From 2000 through 2015, space startups reeled in $13.3 billion in investment cash, including $2.9 billion in venture capital. A full $1.8 billion—or roughly two-thirds—of that venture capital was invested last year alone. The influx of all that VC cash suggests a shifting perception among investors, Christensen says.

Investment in space-related startups was once largely dominated by “advocacy investors” passionate about space travel (think Elon Musk) and corporations with strategic interests in Earth orbit (telecoms, satellite TV providers, etc.). Now, thanks to a handful of very visible successes from companies like SpaceX, a broader base of investors are looking at space startups as more traditional tech investments—the kind that rapidly bring a product to market and generate revenue in the relatively near term. Those products and revenues generally have less to do with space and more to do with information, Christensen says.

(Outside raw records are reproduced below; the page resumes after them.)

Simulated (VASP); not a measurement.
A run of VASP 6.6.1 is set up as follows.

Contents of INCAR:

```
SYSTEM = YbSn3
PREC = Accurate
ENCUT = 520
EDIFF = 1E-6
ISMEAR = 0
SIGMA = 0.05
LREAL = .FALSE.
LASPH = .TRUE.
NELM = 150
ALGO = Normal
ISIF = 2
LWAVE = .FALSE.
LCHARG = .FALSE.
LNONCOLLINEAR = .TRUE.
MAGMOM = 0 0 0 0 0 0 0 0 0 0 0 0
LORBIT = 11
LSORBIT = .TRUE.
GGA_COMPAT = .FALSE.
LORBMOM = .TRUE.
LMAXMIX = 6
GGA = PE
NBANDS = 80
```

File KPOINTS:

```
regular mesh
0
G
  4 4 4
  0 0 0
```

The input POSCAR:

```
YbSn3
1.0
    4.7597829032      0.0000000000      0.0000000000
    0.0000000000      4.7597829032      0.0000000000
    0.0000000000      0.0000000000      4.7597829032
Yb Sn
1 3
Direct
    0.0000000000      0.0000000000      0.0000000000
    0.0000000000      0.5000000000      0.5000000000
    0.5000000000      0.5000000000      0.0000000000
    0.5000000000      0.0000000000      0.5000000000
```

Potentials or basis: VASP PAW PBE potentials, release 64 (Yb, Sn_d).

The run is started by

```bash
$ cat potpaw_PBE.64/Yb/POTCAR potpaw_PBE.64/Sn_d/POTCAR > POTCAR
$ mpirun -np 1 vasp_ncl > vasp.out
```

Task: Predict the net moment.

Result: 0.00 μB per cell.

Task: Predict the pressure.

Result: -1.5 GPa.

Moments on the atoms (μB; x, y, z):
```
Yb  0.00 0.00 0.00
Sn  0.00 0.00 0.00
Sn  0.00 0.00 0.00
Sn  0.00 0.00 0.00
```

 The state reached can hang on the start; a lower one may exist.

“SpaceX opened the door, but what really brought on the investment is data,” she says. A slew of space industry startups—companies like Spire, Planet Labs, Mapbox, BlackSky Global, and Orbital Insight—have attracted venture funds by positioning themselves along a space-based data supply chain, either by building and managing constellations (or future constellations) of small Earth-imaging satellites or by managing and crunching the data those satellites collect. Deployed in large enough numbers, these constellations can provide a regularly refreshing bird’s-eye views of the entire planet—data sets from which companies can monitor global economic activity.

“The play is not because it’s space,” Christensen says. “The play is not even because it’s imagery. The play is because these satellite systems are going to create large data sets, and those data sets yield insight into corporate policy and industrial activity around the globe—things like corporate supply chains, oil production, or shipping and maritime activity.”

Investors see a lot of untapped value in those data sets, and coupled with the falling cost of small satellite components that value is changing investor attitudes toward young space startups. The question going forward, Christensen says, is which companies can move beyond their current pre-revenue stage and begin providing the kinds of returns on investment venture capital firms expect.

“Some people have made money through high valuations, but no one has yet made money just by making money—by selling product,” she says. “That’s why it’s a really exciting time to see how these companies perform. Now the interesting question is going to be: How does this play out in terms of who delivers and when?”